Through December 27, there were just 24 of the bank robberies in which a crook with a weapon threatens a teller and flees.
During the same period there were 260 “note robberies,” in which a suspect enters a bank and hands the teller a note demanding money. Thus, note robberies this year made up more than 90% of the bank robberies recorded by the Joint NYPD-FBI Bank Robbery Task Force.
Note robberies have been on the rise since 2000, when the city had 104 for the year. The number peaked in 2003, at 342. In 2004, they dropped to 184, but this year they are again on the rise.
One note robber targeted 16 Wachovia banks between March and September. He was caught after detectives narrowed down his next likely target and staked him out, police said.
Law enforcement officials said there are explanations for the changing numbers in both categories of bank robbery.
On the one hand, many criminals are wising up to the tough federal laws that await them if they commit a bank robbery with a gun, an FBI spokesman, James Margolin, said.
“Bank robbers are conscious of this stuff,” he said. “Use of a gun in the commission of a bank robbery is an aggravating circumstance. They can get serious time with no good behavior time or probation.”
Meanwhile, some banks aren’t using all the preventive measures the police recommend to prevent bank robberies, including bandit barriers, dye packs, and greeters who approach customers in line to ask if they need assistance, a police spokesman, Deputy Commissioner Paul Browne, said.

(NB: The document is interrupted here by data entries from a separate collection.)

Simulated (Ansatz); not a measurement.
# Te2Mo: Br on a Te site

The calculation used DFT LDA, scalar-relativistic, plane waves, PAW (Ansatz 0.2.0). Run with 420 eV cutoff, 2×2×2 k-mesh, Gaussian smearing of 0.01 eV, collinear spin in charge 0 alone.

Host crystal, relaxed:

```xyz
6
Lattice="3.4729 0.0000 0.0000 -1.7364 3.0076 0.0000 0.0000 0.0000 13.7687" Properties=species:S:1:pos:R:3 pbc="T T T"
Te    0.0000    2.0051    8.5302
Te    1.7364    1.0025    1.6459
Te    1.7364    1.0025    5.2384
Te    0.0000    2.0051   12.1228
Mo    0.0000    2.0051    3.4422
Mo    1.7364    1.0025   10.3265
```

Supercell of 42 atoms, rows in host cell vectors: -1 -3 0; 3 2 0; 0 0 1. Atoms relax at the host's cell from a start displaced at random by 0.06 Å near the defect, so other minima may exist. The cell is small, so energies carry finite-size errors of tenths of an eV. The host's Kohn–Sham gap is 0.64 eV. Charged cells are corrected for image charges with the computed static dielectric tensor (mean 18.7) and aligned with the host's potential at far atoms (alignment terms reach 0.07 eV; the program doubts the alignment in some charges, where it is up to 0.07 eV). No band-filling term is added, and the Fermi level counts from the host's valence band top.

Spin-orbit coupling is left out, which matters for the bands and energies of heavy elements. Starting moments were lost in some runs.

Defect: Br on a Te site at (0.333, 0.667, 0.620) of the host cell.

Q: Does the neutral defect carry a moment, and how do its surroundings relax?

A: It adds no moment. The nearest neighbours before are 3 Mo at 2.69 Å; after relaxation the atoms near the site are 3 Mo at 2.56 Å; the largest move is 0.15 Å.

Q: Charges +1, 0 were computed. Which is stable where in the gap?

After bank robberies surpassed 400 in 2003, the New York Bankers Association joined with the NYPD-FBI task force to assess whether new measures could be used to thwart bank robberies. Many banks joined the law enforcement network, “Apple,” which allows banks to notify the police and other banks after they are robbed, the association’s president, Michael Smith, said.
Still, a police source said yesterday that some banks have been encouraging tellers to hand over money to note robbers without even sounding an alarm. The practice prevents banks from becoming crime scenes, but encourages note robbers to commit more crimes, the source said.
An author and motivational speaker who spent seven and half years in prison for a string of five bank robberies, Troy Evans, said many robbers learn about the ease of note robberies while in prison.
“At banks, they are flat out instructed, told, and trained to hand out the money,” he said. “The last thing they want is any kind of hostage situation. If you are a would-be robber looking for your next fix or money, you choose a bank.”
These crimes of opportunity are not very successful, he said. About 80% of those who attempt them are caught.